This is my first post! Before I fill in my question, first let me say I started with Python when I was 8 and switched to
Java when I was 11. I'm VERY interested in compression, physics simulations, vortices, cellular automaton, and other nerdy stuff. I go to a really advanced school. However, although I am a good programmer, I still have problems with some things like programming algebra and optimizing problems such as compression. I've been trying to solve this for several months and I've been growing desperate. So far in my file compression application I'm making, I have a working GUI, file reader and writer, and decompressor. I have a not-so working, about a third of the way done compressor. My problem needs a lot of explaining, so only help me if you have a lot of time.
Anyways, for the past three quarters of a year (Wow!) I've been working on a dictionary-based file compression application for Mac (but it is platform-independent, you just can double click on compressed files to decompress them) called Comprezzor. The compression method is completely my invention. Basically, it replaces repeating strings with numbers. I've already made it foolproof, with escape characters and everything, and making sure multi digit numbers work.
As you can see there is compression:
How much wood would a woodchuck chuck if a woodchuck could chuck wood?
versus
wood;chuck ;ould; a ;:How much 0 w23011if301c2 10?
The compressed file is roughly 71.4% of the uncompressed file in number of characters. This isn't much, but compression would increase with larger documents.

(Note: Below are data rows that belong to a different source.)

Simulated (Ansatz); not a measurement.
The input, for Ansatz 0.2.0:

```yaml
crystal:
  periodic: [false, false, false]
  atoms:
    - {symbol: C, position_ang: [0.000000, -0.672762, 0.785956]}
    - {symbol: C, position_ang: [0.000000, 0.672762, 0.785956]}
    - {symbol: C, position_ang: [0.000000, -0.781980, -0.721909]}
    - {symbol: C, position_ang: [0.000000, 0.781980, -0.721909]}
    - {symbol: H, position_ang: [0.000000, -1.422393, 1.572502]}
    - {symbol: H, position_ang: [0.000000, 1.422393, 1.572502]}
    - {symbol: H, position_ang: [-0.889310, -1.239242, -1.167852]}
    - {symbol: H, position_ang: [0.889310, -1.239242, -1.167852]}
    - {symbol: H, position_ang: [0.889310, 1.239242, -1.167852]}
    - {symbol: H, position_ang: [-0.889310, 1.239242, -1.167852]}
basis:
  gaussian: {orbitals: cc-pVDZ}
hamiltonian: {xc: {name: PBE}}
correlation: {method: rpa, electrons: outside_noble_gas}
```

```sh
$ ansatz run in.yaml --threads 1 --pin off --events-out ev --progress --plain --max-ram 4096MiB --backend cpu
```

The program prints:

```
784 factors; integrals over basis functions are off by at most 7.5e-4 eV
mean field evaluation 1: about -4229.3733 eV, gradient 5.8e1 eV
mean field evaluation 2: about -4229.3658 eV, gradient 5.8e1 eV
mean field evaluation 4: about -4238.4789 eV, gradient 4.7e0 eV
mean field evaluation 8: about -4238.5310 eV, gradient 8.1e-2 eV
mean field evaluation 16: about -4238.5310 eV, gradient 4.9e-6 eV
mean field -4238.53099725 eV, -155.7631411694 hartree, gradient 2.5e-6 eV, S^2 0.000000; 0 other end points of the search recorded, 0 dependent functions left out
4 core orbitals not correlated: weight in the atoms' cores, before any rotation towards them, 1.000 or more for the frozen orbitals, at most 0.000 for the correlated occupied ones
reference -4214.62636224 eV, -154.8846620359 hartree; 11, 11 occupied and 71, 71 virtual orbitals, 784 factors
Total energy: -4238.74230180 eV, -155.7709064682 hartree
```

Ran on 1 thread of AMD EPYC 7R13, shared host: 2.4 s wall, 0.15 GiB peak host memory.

How it works is it finds every single substring of characters in the whole
string. (up to a certain depth, so it doesn't take hours) It then uses a formula I came up with to find, assuming it is given a single digit number as a replacement. The substrings that save the most space are put in the dictionary first. Or should it be ordered by the ones that repeat the most and save space, because if they go farther down the list they'll get multi-digit numbers and cost more per replacement? And what if, say one repeats more than the other, so it should be 10th on the list and get 9, while the other has to get replaced with [multi-digit escape character]10[multi-digit escape character], and not save any space anymore? Should they be swapped, to make both save space?
Plus, say we have the compressible string "green green green green javagreenhorn javagreenhorn javagreenhorn".
You'll compress "green" and "javagreenhorn". However, "javagreenhorn" is larger and will save more space than "green" per replacement, so the compressed form, not including the dictionary, should look like
"0 0 0 0 1 1 1",
not
"0 0 0 0 java0horn java0horn java0horn"
So, that means that in the formula for how much space "green" saves, the number of repeats should be reduced because
you should replace larger ones first, because they save more space. However, that might not apply to everything, because say the larger
word is only a few characters larger, and it's multi digit, so it doesn't save any space, or saves less space than the smaller word, which is single digit. That would mean that the number of repititions depends on the number of repititions, which throws the program into an infinite loop! AGH!
So, so frustrating!
*throws computer out of window*
Please, I need serious help on a very complicated problem!